Compared to the rest of Wheaton’s vibrant downtown, the southern section of the core business district has been left largely untouched by developers.
But a major apartment project promises to breathe new life into a stagnant area known for a smattering of older office and commercial buildings.
Plans for the seven-story residential complex have received preliminary approval from the city council, setting the stage for the first large-scale housing development to rise up downtown in about a decade. A final vote is expected on Aug. 1.

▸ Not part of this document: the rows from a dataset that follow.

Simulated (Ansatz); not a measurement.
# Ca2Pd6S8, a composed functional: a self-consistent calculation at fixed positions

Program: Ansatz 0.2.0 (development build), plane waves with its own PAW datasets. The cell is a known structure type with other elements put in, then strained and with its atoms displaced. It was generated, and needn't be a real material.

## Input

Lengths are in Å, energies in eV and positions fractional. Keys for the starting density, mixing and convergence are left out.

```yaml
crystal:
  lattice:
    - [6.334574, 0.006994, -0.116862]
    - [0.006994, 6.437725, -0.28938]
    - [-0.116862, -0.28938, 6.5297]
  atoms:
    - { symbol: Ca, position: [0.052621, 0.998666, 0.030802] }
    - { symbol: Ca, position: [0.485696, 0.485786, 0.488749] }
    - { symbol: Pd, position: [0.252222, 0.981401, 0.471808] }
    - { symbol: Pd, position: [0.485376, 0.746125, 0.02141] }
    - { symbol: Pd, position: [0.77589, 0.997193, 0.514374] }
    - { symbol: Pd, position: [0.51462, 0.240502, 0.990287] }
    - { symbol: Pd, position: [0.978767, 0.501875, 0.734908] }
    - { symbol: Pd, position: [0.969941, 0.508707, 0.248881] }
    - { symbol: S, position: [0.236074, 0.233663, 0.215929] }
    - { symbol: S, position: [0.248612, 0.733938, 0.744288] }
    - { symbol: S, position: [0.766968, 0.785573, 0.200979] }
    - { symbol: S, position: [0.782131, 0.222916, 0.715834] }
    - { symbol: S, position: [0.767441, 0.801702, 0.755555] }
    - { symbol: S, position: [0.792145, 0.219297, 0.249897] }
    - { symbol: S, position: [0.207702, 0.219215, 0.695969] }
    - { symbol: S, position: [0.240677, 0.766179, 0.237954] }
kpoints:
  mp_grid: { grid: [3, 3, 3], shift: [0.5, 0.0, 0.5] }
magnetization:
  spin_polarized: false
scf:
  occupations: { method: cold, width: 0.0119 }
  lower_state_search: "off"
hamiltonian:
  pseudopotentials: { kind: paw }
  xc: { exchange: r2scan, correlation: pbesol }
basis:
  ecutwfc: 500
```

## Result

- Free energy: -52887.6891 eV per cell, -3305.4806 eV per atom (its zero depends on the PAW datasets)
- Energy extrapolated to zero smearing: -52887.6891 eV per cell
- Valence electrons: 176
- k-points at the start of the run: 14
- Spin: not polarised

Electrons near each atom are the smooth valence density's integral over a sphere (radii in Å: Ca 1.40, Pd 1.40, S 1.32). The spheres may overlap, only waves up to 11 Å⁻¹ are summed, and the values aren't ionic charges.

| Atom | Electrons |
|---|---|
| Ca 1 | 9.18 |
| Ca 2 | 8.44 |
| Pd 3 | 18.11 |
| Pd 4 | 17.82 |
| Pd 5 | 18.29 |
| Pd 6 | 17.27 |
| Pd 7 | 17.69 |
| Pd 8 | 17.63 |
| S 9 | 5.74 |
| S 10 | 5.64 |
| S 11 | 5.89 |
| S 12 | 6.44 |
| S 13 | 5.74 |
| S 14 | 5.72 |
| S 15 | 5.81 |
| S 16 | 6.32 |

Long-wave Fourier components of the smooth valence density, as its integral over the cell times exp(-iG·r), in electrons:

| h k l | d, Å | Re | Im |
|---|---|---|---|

The downtown has benefitted in recent years from a slew of aesthetic improvements and a bustling outdoor dining scene on Hale Street. The city has spent $35 million on new downtown infrastructure, streetscape and public gathering spaces. Officials see the apartment building as another catalyst for a resurgent downtown.
“We’ve captured lightning in a bottle,” city council member Michael Barbier said.
The project would sustain restaurants and shops by adding foot traffic, officials say. Deerfield-based Banner Real Estate intends to put 334 units within a two-walk block to the Metra train station.
“This project is a continuation of that process of bringing people to the downtown,” Mayor Phil Suess said. “It’s creating housing. It’s giving us flooding remediation that we don’t have. It’s enhancing our streetscapes, so this is a positive for our community.”
The developer initially planned to knock down four buildings to make way for the complex. Banner Real Estate now has deals to acquire adjacent corner properties, allowing the development to take over the full city block bounded by Liberty Drive to the north, Hale Street to the east, Willow Avenue to the south and Wheaton Avenue to the west.
“The fact that they were able to obtain this block basically took away a very significant objection,” said Suess, noting the development “does not touch one residential home.”
Still, some nearby residents object to the building’s height.
“The density is too much. It’s too big,” said Mike Andrews, who lives on south Hale Street. “It’s not appropriate for that block in the city of Wheaton.”
The block is now home to the Egg Harbor Cafe restaurant, a four-story brick office building formerly occupied by Wheaton Bank & Trust, the Perfect Thing consignment store, and a house also used as offices on Willow Avenue. The bank moved out of the office building roughly eight years ago.
In their place, the apartment complex would cover nearly 2.6 acres of downtown land, taking the shape of a Roman numeral two. Egg Harbor would move into a 4,500-square-foot, first-floor space at the northeast corner of the new building.
“The marketplace isn’t building new retail. It’s not building new office. Some of the things that are kind of aspirational just aren’t available in the marketplace,” Suess said. “What’s being built is housing, and I think housing is a public benefit.”
Council members on Monday night directed the city attorney to draw up an ordinance granting a request for zoning changes to allow the construction of the apartment complex. Several council members said they wanted officials to work with St. Michael Catholic Parish, further west along Willow Avenue, to help address traffic flow and improve their student drop-off and pickup operations. Council member Lynn Robbins was the lone dissenting vote.
“Wheaton as we all know has charm, has a wonderful charm in our downtown. We heard lots of conversation about safety, the increase of density, and there were some concessions,” Robbins said. “However, I want to take people back to 2017 when I ran for city council the first time, and that was to be the voice of the people. I cannot support this as it stands today.”
The 79-foot-tall building would contain five stories of units on top of a two-story concrete podium that would hold a leasing office and a private indoor parking garage. The city zoning code allows a maximum height of four stories or 50 feet, whichever is greater, in the area. But city planners note there are several newer downtown buildings of comparable height. The Wheaton 121 building stands 70 feet high.
The city provided economic incentives for that apartment complex and other residential construction downtown over the last 20 some years. The proposed development, however, doesn’t require tax increment financing funds.
“The fact that somebody wants to build a complex like this in Wheaton, that they want to build a complex like this without public or TIF assistance, that’s a good thing,” Suess said.
Units would range from studio apartments to townhouse units with street access.